An interesting discussion appeared on #debian on OFTC regarding TOR. One person
was of the view that "many intelligence and other agencies are probably heavily
involved in tor". As the discussion continued (yes, I should have pointed out
it was OT for the channel...) it appeared that privicy and anonymity were
getting confused.
Now, I'm not a huge TOR fan (being an oper on OFTC), but I seriously doubt that
government agencies are 'heavily involved'. I was pointed at
an article to back this
claim up, but the article doesn't. Instead, it (and the original claim) raises
a couple of interesting issues.
Firstly, there is a difference between privacy and anonymity, although closely
related. Privacy allows you to keep information about yourself secret, and
anonymity allows you to keep you yourself secret. In the case linked, although
the people browsing were anonymous, and maintained privacy, this was broken
when they revealed information about themselves. Breaking this privacy broke
their anonymity. TOR doesn't even grantee complete anonymity:
Tor can't solve all anonymity problems. It focuses only on protecting the transport of data. You need to use protocol-specific support software if you don't want the sites you visit to see your identifying information. For example, you can use web proxies such as Privoxy while web browsing to block cookies and withhold information about your browser type. Also, to protect your anonymity, be smart. Don't provide your name or other revealing information in web forms.

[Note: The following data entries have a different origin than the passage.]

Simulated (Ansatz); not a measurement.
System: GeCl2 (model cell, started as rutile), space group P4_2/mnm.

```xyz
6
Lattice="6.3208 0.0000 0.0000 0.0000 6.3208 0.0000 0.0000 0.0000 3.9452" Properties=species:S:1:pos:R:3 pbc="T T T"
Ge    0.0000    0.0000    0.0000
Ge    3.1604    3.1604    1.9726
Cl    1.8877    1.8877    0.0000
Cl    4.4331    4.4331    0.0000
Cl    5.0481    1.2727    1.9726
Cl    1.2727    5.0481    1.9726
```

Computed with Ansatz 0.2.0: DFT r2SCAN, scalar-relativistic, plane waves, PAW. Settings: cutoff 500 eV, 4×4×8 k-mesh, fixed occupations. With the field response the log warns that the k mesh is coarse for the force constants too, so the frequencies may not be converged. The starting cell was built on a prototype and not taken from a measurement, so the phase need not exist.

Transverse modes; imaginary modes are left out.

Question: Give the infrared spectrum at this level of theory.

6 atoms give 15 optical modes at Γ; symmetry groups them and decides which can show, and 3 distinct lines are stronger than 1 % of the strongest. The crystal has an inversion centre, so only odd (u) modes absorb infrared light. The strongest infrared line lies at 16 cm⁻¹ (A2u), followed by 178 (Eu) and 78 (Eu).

[http://www.torproject.org/overview.html.en]
Used properly, TOR can be a very powerful tool to help, but certainly
isn't a silver bullet. It needs to be used properly to prevent your identity
being known (anonymity). However, without privacy, this is nothing.
Even without these safeguards, it would require significant
resources (and may not be possible) to reliably retrieve useful information
about one particular person. This leads to the
Greater Internet Fuckwad
Theory, which is the main issue I have with TOR, but that's a different post.
So, the question is: do you want privacy or anonymity when using the internet?
You need to know what you want before you use a tool, as nothing can beat user
education on how to keep your browsing details out of the 'wrong hands'.